A Case Against U.S. Dollarization

Challenge, July, 2000 by George von Furstenberg

One way of explaining the difference between unilateral and multilateral monetary union is to think of what happens when a minor national airline company gets such a bad reputation that almost all air travelers, foreign and domestic, prefer to fly on other carriers. Eventually that bankrupt airline and all its local airbusing and landing rights are sold to a foreign carrier for a penny, and good riddance.

But what if the small national airline had in fact been well run but now was unable to overcome the enormous network and code-sharing externalities that it could not enjoy as long as it remained on its own? It would then seek a timely business combination, such as a friendly merger, that did not imply being closed down and declared dead for foreign vultures. Even if the small airline were to lose its national identity through an exchange of shares in the surviving carrier, there would then be full maintenance of value and, indeed, the creation of new value, for both the acquired and acquirer, through an economically efficient merger. By contrast, if the acquirer refused a timely merger, declined to give anything of value, and instead waited until the small national carrier had gone belly-up, then one has a picture of the industrial-relations equivalent of what happens under unilateral monetary union.

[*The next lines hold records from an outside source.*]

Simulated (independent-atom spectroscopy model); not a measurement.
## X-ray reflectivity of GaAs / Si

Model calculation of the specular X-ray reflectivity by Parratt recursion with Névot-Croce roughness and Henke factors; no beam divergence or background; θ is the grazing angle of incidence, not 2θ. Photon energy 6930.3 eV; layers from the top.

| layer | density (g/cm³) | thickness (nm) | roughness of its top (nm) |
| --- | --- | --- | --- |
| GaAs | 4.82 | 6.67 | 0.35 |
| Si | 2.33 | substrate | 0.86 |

Many applaud complete dollarization, the least adaptable and least giving form of monetary union, as more stable and efficient than carrying on with heavily protected, poorly maintained, and ultimately doomed mini-carriers of monetary services, particularly in South and Central America and in the Caribbean. Others would say that taking a dangerous toy away from a small country is all to the good, without acknowledging that its customer base should be worth something. By definition, Pyrrhic victories do not last, but neither do those that are completely unrestrained. On the European continent, commanders often could lay siege and starve out a free city rather than come to terms with its citizens if theirs was the only army and cavalry in the field. A few far-sighted field marshals chose the latter course, sparing the city nonetheless, and they tend to be remembered as builders of history.

Multilateral union is much kinder to small countries than joining a monetary union unilaterally, per unassisted formal dollarization. It does not expropriate their national monetary asset through annihilation and foreign replacement. Rather it transforms this asset from a national to a multinational form and makes it whole in the process. For even if a country had lost part of the domestic component of its monetary base, and hence part of its national seignorage, through currency substitution to the dominant international currency in the region, its seignorage share would be based on estimates of all of the common currency circulating within it after monetary union. The deutsche mark notes that account for 10-20 percent of Poland's currency supply, together with U.s. dollars and zloty, now still yield a flow of seignorage benefits to Germany--via interest saved on the debt that the German government otherwise would have issued. However, this foreign fraction will become part of Poland's own euros and seignor age share once Poland has joined the European Monetary Union, as well may happen in the course of this decade. In addition, the head of Poland's national bank (NBP) then will have a seat on the European Central Bank (ECB) Council, like every other member, thus acceding through a merger of equals. Financial and banking systems, once cleaned up and properly provisioned and mutually supervised, will start to mesh throughout a wider European monetary region, so that even country risk will drop sharply. Poland, incidentally, has had a per capita gross domestic product (GDP) that in 1997 was about the same as that of Mexico at the prevailing average exchange rates. Hence multilateral monetary union need not be a rich-country exclusive.